Graham fired Chow in December after the paper conducted an investigation and discovered he had paid a below-market price for the condominium. The union is seeking full reinstatement; the company is asking McDonald to uphold Chow’s dismissal.

Chow said the deal was a settlement for his complaint that the floorplan of a townhouse he bought from Concord in 1995 was altered without his authority. There was testimony that in 1997, Concord adjusted the price by about $15,000 to reflect the altered floor plan.

Jordan said this adjustment resolved Chow’s complaint, and that the further discount on the later unit could not be justified. Askew said both Chow and Henry Man, Concord‘s former chief operating officer, felt a price reduction on the Waterford condo was necessary and fair, and that the newspaper couldn’t suggest otherwise.

She also reminded McDonald that the paper has no written code of conduct. In the absence of written policies, which some other print and broadcast media have, the newspaper can’t fairly accuse reporters of not adhering to a strict standard, she said.

And she pointed out that the newspaper wasn’t alleging Chow was biased in his reporting.

But Jordan told McDonald there are three universal concepts of ethics in journalism that every reporter understands: It is wrong to make up things, to claim other peoples’ work as your own, and to accept money or benefits from people you cover.

If Chow had a difficulty with Concord Pacific as a customer, he should have disclosed it, Jordan said. But it wasn’t until after the tip was made that the company learned of the situation.

McDonald reserved judgment and said he would rule within 10 days.

Developers offer ‘clubs’ as community catalysts

Saturday, January 22nd, 2005

CONDOMINIUM LIVING : Pools, once upon a time as splashyas it gets, no longer enough; either the market or municipal authorities routinely demanding more, developers report

Kim Pemberton
Sun

 

CREDIT: Peter Battistoni, Vancouver Sun

Hani Lammam (above) is the Cressy Development executive managing the four-tower Hamptons Park project in Richmond.

 

Fifteen years ago an “amenity centre” in a condominium project basically meant the place had an extra room in the basement for social gatherings or maybe a pool if you were lucky.

But today, the centre is more like a luxury club, boasting such features as a pool, hot tub, steam and sauna room, party room with full kitchen, yoga and pilates studio, a billiards lounge, outdoor barbecue, private theatre and, in the one recent Vancouver development, a fleet of kayaks and two 10-pin bowling alleys.

“Clubs” are increasingly being built in larger condominium projects by developers eager to sell the full lifestyle package to target markets, like “active singles” or “empty-nesters.”

In some municipalities these clubs or amenity centres are actually a requirement by city officials who fear the increase in population from large developments will put too much of a strain on city amenities.

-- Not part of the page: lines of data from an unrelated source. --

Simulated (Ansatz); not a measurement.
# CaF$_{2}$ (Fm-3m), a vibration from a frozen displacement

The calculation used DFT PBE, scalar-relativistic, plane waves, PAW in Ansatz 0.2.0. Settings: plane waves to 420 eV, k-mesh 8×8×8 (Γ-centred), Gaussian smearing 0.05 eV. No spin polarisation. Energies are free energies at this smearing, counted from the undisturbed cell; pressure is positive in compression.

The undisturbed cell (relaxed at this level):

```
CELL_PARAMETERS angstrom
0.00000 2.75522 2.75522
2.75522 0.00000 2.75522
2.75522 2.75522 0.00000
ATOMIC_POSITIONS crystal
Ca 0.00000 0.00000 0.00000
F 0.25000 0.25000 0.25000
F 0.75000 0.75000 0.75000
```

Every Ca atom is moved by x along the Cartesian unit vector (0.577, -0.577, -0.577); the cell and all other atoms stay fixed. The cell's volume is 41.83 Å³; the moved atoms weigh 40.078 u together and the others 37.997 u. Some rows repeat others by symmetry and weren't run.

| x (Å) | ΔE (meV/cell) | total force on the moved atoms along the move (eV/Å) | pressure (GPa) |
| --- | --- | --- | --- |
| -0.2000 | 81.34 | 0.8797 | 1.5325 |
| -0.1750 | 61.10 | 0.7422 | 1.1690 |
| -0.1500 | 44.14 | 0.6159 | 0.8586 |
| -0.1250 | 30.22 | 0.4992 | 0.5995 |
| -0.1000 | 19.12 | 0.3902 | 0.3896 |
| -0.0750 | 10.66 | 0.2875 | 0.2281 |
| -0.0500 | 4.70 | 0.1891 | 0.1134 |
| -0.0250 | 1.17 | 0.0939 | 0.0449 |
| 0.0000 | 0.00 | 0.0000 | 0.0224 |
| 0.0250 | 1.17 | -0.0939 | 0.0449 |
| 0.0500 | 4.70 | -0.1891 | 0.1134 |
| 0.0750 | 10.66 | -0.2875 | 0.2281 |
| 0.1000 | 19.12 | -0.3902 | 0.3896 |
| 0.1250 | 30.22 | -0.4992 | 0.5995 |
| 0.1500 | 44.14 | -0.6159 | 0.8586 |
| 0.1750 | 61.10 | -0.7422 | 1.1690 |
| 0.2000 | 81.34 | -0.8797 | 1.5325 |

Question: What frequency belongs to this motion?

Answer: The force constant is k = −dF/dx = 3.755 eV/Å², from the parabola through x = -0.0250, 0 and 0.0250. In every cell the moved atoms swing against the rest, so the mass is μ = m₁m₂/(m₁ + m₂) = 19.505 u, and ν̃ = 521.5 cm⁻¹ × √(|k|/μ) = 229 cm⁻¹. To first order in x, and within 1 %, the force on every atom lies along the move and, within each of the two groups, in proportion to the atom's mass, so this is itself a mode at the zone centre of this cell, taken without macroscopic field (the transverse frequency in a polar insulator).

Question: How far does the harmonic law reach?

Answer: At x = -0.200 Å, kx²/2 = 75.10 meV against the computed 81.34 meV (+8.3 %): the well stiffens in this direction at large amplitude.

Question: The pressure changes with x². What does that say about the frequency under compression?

“In Richmond if you don’t provide an amenity centre they will charge you a levy,” says Michael Ferreira, president of Urban Analytics, a research and consulting company specializing in the new home market.

“The developers will argue they already pay development cost charges which are to help the city build amenities.”

But Ferreira noted despite the controversy, in many cases developers are happy to offer amenity centres or clubs because they appeal to their target market.

“They (clubs) can add value to a development. The advantage is they provide a meeting place for residents. Even though you live close you often don’t see a lot of people. They help give a development more of a community feel,” he said.

“In the downtown condo developments they’ll make them a little more intricate and some developers are being careful to see exactly what amenities are being used.”

For instance, in downtown Vancouver it was noticed that more and more families with children were buying high-rise apartments and families said they wanted more space available to them in the building. The solution for some developments was expanding the family room.

“Having a parent room is great to take a child to burn off steam outside the unit,” said MAC Real Estate Solutions co-owner Cameron McNeill, who added an amenity package could be as simple as a television lounge to a full spa-like resort.

In any event, he said, the reality of downtown real estate is buyers are looking for activities to do “outside their four walls.”

“If you have a 400-square-foot apartment and you want to entertain you can do it in an amenity room. At first I thought it (amenity centres) was a marketing tool but I can see they are being used. In some downtown developments it’s difficult to book a room (for entertaining).”

But both McNeill and Ferreira say developers are being careful to be cost-effective with any club they build to ensure it remains cost-effective as far as monthly maintenance fees go.

McNeill estimates maintenance fees can range from $90 for a 400-square-foot studio to $300 or more for the more luxurious downtown units.

Ferreira advises anyone buying into a project with a club ensure they are comfortable with the monthly fee and consider what will happen as the project ages.

CREDIT: Stuart Davis, Vancouver Sun

The 5,000-square-foot clubhouse at Langley’s Sagebrook development includes a billiard table, fireplace, kitchen and exercise room.

 

“Ask as the project ages will the maintenance cost increase as well?” he said.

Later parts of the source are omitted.